In short, undifferentiated heavy lifting is everything that an application needs to do but doesn’t increase its competitive advantage in the eyes of its customers. It can be extremely difficult and crucial things like managing servers for a scaling applications or authentication security. But from a customer’s perspective, as long as the application works quickly and securely, they don’t really care what your cloud infrastructure looks like.
The term has been heavily used in software development but I think it can be expanded to broad functions of a company. For non-software development, there still exists a ton of undifferentiated heavy lifting: invoicing, multi channel management, content creation, people management, scheduling etc. Undifferentiated heavy lifting doesn’t mean that it’s not important or not consequential – it’s crucial but everyone has to do it well to even compete!
Even when I think of the small (but growing!) enterprise of Automate All the Things! Its core goal (today!) is to provide you an entertaining stream and a newsletter every week. What I say and write every week are the differentiated heavy lifting
(doesn’t mean that it’s always good!). Everything else doesn’t matter to you.
Now think of everything that comes with that goal: managing aatt.io,
syncing my content across multiple platforms (thanks to Parabola
), all of the infrastructure in sending this email, managing questions from multiple channels, stream quality etc. etc. And this platform is free!
Software generally has always is in the business of solving every company’s undifferentiated heavy lifting. It’s why software is eating the world: when you look at a business, very little of it is truly differentiated work (and why they should spend so much time making sure to preserve it)! That leaves a lot of space for companies to solve everything else. However, just like in the case of software development, outsourcing to different vendors creates a whole new set of problems: how do we have all of these vendors play nice and communicate to each.
I think this is where no-code comes in: it can help you create apps that manage most of your undifferentiated heavy lifting in one type of application. Kills two birds with one stone: build better applications to handle your undifferentiated heavy lifting without multiplying tools. You still have the hurdle of building those applications but if you’re reading this newsletter, that hurdle probably doesn’t seem daunting to you.
I often get pitched new tools but before integrating any tool into my stack, I consider the following tiers:
Tier 1: your existing no-code tools (e.g. Airtable/retool/typeform etc.)

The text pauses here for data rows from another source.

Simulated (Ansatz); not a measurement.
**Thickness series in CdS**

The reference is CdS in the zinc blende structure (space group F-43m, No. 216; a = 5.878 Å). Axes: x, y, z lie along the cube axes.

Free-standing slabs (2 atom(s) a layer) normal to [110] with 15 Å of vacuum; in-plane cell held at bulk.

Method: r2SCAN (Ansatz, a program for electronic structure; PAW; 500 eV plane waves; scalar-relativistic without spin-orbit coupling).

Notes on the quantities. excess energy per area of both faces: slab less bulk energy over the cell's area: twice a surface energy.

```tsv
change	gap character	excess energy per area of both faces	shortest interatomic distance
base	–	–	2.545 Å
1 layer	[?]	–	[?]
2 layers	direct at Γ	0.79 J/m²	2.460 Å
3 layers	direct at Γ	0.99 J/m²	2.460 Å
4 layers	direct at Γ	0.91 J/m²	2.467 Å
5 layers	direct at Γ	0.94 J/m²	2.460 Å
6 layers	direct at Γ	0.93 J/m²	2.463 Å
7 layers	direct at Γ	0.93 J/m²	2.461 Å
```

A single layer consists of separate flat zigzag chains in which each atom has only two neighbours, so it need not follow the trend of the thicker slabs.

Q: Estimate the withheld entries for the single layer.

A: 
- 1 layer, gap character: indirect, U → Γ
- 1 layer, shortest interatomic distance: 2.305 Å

Tier 2: a vertical saas software that integrates with my no-code stack directly
Tier 3: vertical saas that integrates with my tier 1 tool through a third party
Tier 4: point solution that doesn’t integrate with my tool
Tier 5: custom build/code
I don’t think this can quite be generalized to businesses but I do hope we view no-code tools not as “things that plug the holes” but instead view vertical saas as the tools that plug holes when our no-code stack doesn’t suffice.